A new method of measuring emissions from cooking stoves could help improve human health and enhance the accuracy of global climate models.
Wood-fuelled cooking stoves are commonly used in Central America and other Third World nations. Producing copious amounts of noxious smoke, the stoves can be detrimental to human health. Lack of knowledge about the characteristics and quantities of emissions from millions of these modified campfires is a major contributor to uncertainties in global emission inventories of particulate matter.
To improve the measurement and characterisation of emissions from wood-fuelled cookstoves, researchers at the University of Illinois at Urbana-Champaign have designed and built a portable, battery-operated sampling cart. The inexpensive and mobile monitoring system can be taken to remote locations to better evaluate emission sources.
“We have established working relationships with non-profit organisations in the United States and in developing countries that afford us access to ongoing measurements of both traditional and improved wood-burning cookstoves,” said Tami Bond, a professor of civil and environmental engineering. “These partnerships form the foundation for achieving a positive impact on both human health and the environment.”
In the past, field measurements were difficult to obtain for many reasons, including limited access to remote sites and the lack of power to operate equipment. While cooking fires have been replicated and measured in laboratory settings, the results may not represent actual cooking practices.
“To be accurate, we really need to measure while food is being cooked,” said graduate student Christoph Roden. “We need to record how much fuel is consumed, and we need to examine the type, size and condition of the wood that is burned.”
The sampling cart carries sensors for measuring carbon dioxide and carbon monoxide, a particle soot absorption photometer for measuring particle colour, a nephelometer for measuring particle concentration, and two filters for collecting particles for later analysis. A battery-operated power supply and data-acquisition system complete the design.
In collaboration with two non-profit agencies — Trees, Water and People (based in the United States) and AHDESA (the Honduran Association for Development) — Bond and Roden took their sampling cart to Honduras, where for two weeks they measured emissions from a number of traditional cookstoves. The researchers are now comparing their field measurements with previous laboratory studies, and examining the implications upon human health and global climate modelling.
“Scientists have been assuming certain properties of particles based on testing performed in laboratories,” Roden said. “We are finding, however, that the properties really depend upon the conditions under which the wood is burned, and those properties in turn affect the climate differently.”

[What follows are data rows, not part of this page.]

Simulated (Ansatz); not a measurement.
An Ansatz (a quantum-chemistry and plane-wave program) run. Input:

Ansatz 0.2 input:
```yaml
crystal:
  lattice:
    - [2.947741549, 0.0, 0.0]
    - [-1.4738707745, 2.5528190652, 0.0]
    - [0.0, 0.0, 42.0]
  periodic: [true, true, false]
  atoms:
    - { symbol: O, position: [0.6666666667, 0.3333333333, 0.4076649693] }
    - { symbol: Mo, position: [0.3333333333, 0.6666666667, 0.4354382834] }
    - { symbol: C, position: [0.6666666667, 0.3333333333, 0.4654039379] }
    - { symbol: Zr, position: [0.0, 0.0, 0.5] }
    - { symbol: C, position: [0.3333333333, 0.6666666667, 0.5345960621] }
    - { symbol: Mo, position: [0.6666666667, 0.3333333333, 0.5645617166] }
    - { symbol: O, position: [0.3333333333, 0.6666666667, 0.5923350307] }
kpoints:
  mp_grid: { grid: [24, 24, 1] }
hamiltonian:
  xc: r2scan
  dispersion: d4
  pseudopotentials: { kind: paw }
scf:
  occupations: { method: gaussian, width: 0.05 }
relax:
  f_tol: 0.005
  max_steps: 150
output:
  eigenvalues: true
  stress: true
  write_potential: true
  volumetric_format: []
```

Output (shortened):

Particle characteristics depend, for example, upon whether the fire is flaming or smouldering. Wood size also makes a big difference. Because larger pieces don’t heat up as fast, more volatile material can be released over longer periods. The bottom line, Roden said, is that not much testing has been performed on the kinds of traditional technology that emit most of the particles in the atmosphere.
“This was a pilot program and provided a baseline study on emissions,” Bond said. “Improved, fuel-efficient and pollutant-reducing cookstoves have been developed and are being distributed throughout villages in Honduras by the nonprofits that we work with. We will return next summer to measure and compare the emissions from the new stoves.”